As legal fight over Guard deployment plays out, Noem vows to continue 
		Trump's immigration crackdown
		
		[June 13, 2025]  
		By KRYSTA FAURIA, OLGA R. RODRIGUEZ and JOHN SEEWER 
		
		LOS ANGELES (AP) — Homeland Security Secretary Kristi Noem pledged to 
		carry on with the Trump administration’s immigration crackdown despite 
		waves of unrest across the U.S. 
		 
		Hours after her comment Thursday, a judge directed the president to 
		return control to California over National Guard troops he deployed 
		after protests erupted over the immigration crackdown, but an appeals 
		court quickly put the brakes on that and temporarily blocked the order 
		that was to go into effect on Friday. The 9th U.S. Circuit Court of 
		Appeals scheduled a hearing on the matter for Tuesday. 
		 
		The federal judge's temporary restraining order said the Guard 
		deployment was illegal and both violated the Tenth Amendment and 
		exceeded President Donald Trump's statutory authority. The order applied 
		only to the National Guard troops and not Marines who were also deployed 
		to the LA protests. The judge said he would not rule on the Marines 
		because they were not out on the streets yet. 
		 
		Gov. Gavin Newsom who had asked the judge for an emergency stop to 
		troops helping carry out immigration raids, had praised the order before 
		it was blocked saying “today was really about a test of democracy, and 
		today we passed the test" and had said he would be redeploying Guard 
		soldiers to “what they were doing before Donald Trump commandeered 
		them.” 
		 
		White House spokesperson Anna Kelly said the president acted within his 
		powers and that the federal judge's order “puts our brave federal 
		officials in danger. The district court has no authority to usurp the 
		President’s authority as Commander in Chief." 
		 
		The developments unfolded as protests continued in cities nationwide and 
		the country braced for major demonstrations against Trump over the 
		weekend. 
		
		
		  
		
		‘This is only going to continue,’ DHS chief says of raids 
		 
		Noem said the immigration raids that fueled the protests would move 
		forward and agents have thousands of targets. 
		 
		“This is only going to continue until we have peace on the streets of 
		Los Angeles,” she said during a news conference that was interrupted by 
		shouting from U.S. Sen. Alex Padilla, a California Democrat who was 
		forcibly removed from the event. 
		 
		Newsom has warned that the military intervention is part of a broader 
		effort by Trump to overturn norms at the heart of the nation’s 
		democracy. He also said sending Guard troops on the raids has further 
		inflamed tensions in LA. 
		 
		So far the protests have been centered mostly in downtown near City Hall 
		and a federal detention center where some immigrants are being held. 
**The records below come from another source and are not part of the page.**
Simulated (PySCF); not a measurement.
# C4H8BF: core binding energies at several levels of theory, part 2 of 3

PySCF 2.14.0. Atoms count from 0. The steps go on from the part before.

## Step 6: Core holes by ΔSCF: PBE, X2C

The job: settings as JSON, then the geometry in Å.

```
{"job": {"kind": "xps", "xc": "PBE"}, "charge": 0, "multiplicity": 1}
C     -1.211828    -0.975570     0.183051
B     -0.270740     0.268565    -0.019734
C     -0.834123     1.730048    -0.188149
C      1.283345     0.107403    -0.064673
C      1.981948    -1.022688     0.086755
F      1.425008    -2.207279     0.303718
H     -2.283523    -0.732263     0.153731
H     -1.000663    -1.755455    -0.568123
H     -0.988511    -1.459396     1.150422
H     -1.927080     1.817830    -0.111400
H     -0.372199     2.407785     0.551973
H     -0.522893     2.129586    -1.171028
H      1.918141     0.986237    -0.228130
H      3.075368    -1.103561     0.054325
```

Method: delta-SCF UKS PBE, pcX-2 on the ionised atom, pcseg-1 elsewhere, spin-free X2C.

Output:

		Much of the sprawling city has been spared from the protests. 
		 
		On the third night of an 8 p.m. curfew, Los Angeles police arrested 
		several demonstrators who refused orders to leave a street downtown. 
		Earlier in the night, officers with the Department of Homeland Security 
		deployed flash bangs to disperse a crowd that had gathered near the 
		jail, sending protesters sprinting away. 
		 
		Those incidents were outliers. As with the past two nights, the 
		hourslong demonstrations remained peaceful and upbeat, drawing a few 
		hundred attendees who marched through downtown chanting, dancing and 
		poking fun at the Trump administration’s characterization of the city as 
		a “war zone.” 
		 
		Elsewhere, demonstrations have picked up across the U.S., emerging in 
		more than a dozen major cities. Some have led to clashes with police and 
		hundreds have been arrested. 
		 
		Noem calls action in LA a blueprint 
		 
		The immigration agents conducting the raids in LA are “putting together 
		a model and a blueprint” for other communities, Noem said. 
		
		  
		
		[to top of second column]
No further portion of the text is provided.